That same day seniors had halted the water connection to the hostel bathrooms. “Freshers had been woken up at 1 a.m. and ragged. The staff warden, who was in a room close by had not even come to look into it,” he added.
Thereafter, the son visited his parents in Gampaha and returned to the university after a week. On the day he returned, on his way to the canteen, seniors approached him and took him to the seniors’ hostel. The seniors slapped the fresher on both cheeks, beat him on his back and asked him to undress, to which he refused. “He was pulled by the collar. There are nail marks on his neck. The buttons of his shirt have been ripped off. He has been beaten severely,” his father said.
Unable to bear the assault, the son fainted and regained consciousness after about fifteen minutes. The seniors scolded him saying he was pretending. He fainted once again and was kicked. “Hearing footsteps, they pushed my son out of the dormitory. He had walked out of the university with difficulty, passing a security guard as well. He took a bus home,” said the father. Wickramasinghe said his son pleaded with him not to complain to the police, as his peers could be ragged even more as a result of it.

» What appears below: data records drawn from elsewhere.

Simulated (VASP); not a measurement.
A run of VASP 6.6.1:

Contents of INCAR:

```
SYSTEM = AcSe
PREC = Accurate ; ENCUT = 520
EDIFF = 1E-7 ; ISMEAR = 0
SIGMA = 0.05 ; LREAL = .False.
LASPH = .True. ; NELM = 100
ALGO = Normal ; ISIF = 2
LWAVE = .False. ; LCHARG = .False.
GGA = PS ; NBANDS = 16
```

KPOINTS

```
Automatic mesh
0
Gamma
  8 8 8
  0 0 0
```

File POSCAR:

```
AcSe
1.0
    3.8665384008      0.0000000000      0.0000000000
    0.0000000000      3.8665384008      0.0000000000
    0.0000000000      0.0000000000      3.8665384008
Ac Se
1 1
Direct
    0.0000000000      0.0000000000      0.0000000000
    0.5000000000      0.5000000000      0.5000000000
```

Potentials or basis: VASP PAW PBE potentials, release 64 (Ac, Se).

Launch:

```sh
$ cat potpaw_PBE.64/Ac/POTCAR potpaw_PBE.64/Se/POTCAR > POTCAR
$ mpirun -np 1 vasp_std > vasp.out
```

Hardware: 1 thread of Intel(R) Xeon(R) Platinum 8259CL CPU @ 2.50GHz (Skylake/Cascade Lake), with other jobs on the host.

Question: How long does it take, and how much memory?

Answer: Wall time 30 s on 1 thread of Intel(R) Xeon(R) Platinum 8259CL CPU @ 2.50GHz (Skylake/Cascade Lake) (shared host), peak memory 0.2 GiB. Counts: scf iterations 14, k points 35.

“We met the UGC chairman seeking a transfer. When my son was narrating his experience, he fainted due to his traumatic experience. The Vice Chancellor was also contacted. He asked us to come to the university, saying he would take care of it,” he said. However, they had not been successful in procuring a transfer.
“The boys had been asked to act as if they were in pornography.”
The parents of a fresher, a hosteller at the Rajarata Management Faculty, have also been very apprehensive over the frequent complaints of their daughter about ragging. She had on several occasions refused to go back to the university. According to her mother, seniors surround freshers, intimidate them and scold them in obscene language. “Freshers have been asked to come to the canteen called ‘hilton’ at 6 a.m., where they are ragged. Freshers are required to remember the names of all their peers (300 students or more), their parents’ names and room number. If they didn’t know these, they would be scolded and degraded inhumanly,” the mother said.
Lectures end by 5 p.m. However, all freshers are required to go to the canteen afterwards. Female freshers are released from the rag just before 8.30, which is the latest time to enter the hostel. Male freshers are allowed to leave before 10.30, so they could enter the hostel.
However, the mother said the seniors came to the boys’ dormitory at 12 a.m. and ragged them till 3 a.m. “They had been asked to act as if they were in blue films (pornographic content). One person had to play music while another pretends to be videoing it,’ she said. On the day of the inauguration, the parents had been told by members of the student council at a meeting that there was no ragging in the university. However they had learned that this was far from the truth.
Prof. Mohan De Silva, the chairman of the University Grants Commission (UGC) said that the university had not given any power to the seniors. “Student Councils say they teach freshers the good and the bad. But this is not what they do. Universities have not given student unions the power to do whatever they want to in this manner. Ragging in our language is termed as a subculture by students. The problem is to draw the line here,’ he said.
“In the South East university, the police is involved. There have been many complaints. For the first time, students gave complaints in writing. Students have become stronger in reporting,” he said, adding that the universities have also become proactive in putting a stop to ragging.
“This year, there was an affidavit in the handbook on the registration process which is expected from the mother, father or guardian, that they have understood the consequences of their child getting caught for ragging. The Ragging Act of 1998 is now implemented by the judiciary and ragging is an non-bailable offense,’ he noted.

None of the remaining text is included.